"Let books be your dining table, / And you shall be full of delights. / Let them be your
And you shall sleep restful nights" (St. Ephraim the Syrian).

Tuesday, July 5, 2016

David Rieff on the Duty to Forget (I)

As it happened, I was sitting out toward dusk on perhaps the loveliest summer evening so far, finishing the reading of David Rieff's powerful and important book In Praise of Forgetting: Historical Memory and Its Ironies before coming in to the news of the death of Elie Wiesel, whose efforts to ensure perpetual remembrance of the Holocaust come in for critical scrutiny in Rieff's book.

Rieff's book is one of several to have emerged stressing the importance of forgetting--indeed, the moral imperative and duty to forget, at least some conflicts at least some of the time--as I have noted on here in drawing attention to Manuel Cruz's book, inter alia. Though this work--as I noted here--does not deal much with Christian approaches to history and memory, nor to conflicts involving Christians, I have been engaged for some time in thinking with authors such as Rieff to see how useful their work could be to the on-going project of Catholic-Orthodox healing of memories as well as to Christian-Muslim relations in the context of (entirely bogus) "memories" of the "Crusades."

Rieff's book is a subtle, careful work that does indeed make the case for forgetting, but not in a simplistic manner. He recognizes the importance of memory and remembering, but severely puts to the question any notion that collective memory is a coherent and tangible reality instead of a political cipher, a metaphor, and, on balance, a rather dangerous tool of identity always in service of some agenda or other.

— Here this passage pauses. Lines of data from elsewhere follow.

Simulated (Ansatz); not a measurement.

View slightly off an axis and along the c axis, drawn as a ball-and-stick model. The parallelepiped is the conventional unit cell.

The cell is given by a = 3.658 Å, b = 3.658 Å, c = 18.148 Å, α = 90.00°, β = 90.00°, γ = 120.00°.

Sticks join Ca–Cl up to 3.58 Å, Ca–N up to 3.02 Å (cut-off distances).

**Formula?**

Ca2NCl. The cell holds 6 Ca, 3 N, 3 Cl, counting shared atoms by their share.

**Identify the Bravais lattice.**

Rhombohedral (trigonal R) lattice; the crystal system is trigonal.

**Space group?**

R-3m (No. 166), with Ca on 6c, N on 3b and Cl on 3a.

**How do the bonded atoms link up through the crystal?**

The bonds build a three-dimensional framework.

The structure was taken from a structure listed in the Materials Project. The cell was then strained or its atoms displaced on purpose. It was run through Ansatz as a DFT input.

Moreover, he asks--as Cruz did--whether and where all this emphasis on remembering has made the world a better place. Did insistence on not forgetting the Armenian genocide of 1915 prevent the Ukrainian terror-famine of 1932-33, the Holocaust of 1939-45, or more recent genocides in Rwanda, Cambodia, the Balkans in the 1990s, and elsewhere? Has insistence on remembering the Holocaust solved the problem of anti-Semitism? Have no Jews anywhere been killed since 1945, or at least 1948 and the creation of the state of Israel in part as a way of saying "Never forget!" and "Never again!" to the Holocaust?